Whether that argument lands for a six-person plumbing business that just wants reliable email and the ability to send Word documents is a different question.
What's clear is that SaaS pricing has been rising faster than general inflation for years, and that trend is accelerating. The SaaS Inflation Index published by Vertice found that software price inflation is now running at nearly five times the standard market inflation rate across G7 countries. Microsoft is the most visible example right now, but it isn't the only one. Slack increased its Pro plan pricing earlier this year. Other SaaS vendors have adjusted tiers or reduced what's included at lower price points without making much noise about it.
The vendors operating this way have a structural advantage: once a business has built its workflows around a tool, switching is genuinely painful. Your email, your files, your calendar, your video calls — when that's all sitting inside Microsoft 365, the friction of moving is high. Vendors know this, and pricing decisions reflect it.

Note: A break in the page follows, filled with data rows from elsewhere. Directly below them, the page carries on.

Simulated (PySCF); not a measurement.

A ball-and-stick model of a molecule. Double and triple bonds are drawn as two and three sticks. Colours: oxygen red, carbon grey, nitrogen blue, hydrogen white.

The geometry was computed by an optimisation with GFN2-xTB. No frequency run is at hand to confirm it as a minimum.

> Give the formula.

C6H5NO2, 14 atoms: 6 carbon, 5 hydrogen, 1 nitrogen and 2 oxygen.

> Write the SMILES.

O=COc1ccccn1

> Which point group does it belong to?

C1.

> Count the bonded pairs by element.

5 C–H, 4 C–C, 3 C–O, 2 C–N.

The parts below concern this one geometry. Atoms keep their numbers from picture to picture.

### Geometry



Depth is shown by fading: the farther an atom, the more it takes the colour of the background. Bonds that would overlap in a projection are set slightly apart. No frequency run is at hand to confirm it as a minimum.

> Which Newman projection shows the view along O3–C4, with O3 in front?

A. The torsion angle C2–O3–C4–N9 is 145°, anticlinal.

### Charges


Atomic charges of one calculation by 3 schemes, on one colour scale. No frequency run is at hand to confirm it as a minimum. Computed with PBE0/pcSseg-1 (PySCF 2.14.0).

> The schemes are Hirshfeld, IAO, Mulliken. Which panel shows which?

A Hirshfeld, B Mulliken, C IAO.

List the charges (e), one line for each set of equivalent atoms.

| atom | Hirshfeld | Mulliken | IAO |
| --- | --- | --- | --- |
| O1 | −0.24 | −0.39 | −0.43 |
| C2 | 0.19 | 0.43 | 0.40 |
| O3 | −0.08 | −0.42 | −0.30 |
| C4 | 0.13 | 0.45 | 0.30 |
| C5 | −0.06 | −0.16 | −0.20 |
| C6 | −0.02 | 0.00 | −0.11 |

This isn't unique to Microsoft. It's a pattern across the SaaS market. And for small businesses without a dedicated IT person watching the numbers, these incremental increases tend to compound quietly in the background.
What to Do Before July 1
There are a handful of practical moves worth making in the next few weeks, before the new pricing locks in.
Check your renewal date first
If your Microsoft 365 renewal date falls before July 1, 2026, you may be able to renew at current pricing and lock those rates in until your next renewal after July 1 — potentially giving you another 12 months before the increase hits. This is worth confirming directly in your Microsoft 365 admin centre or through whoever manages your subscription. Even a few months' buffer is worth having.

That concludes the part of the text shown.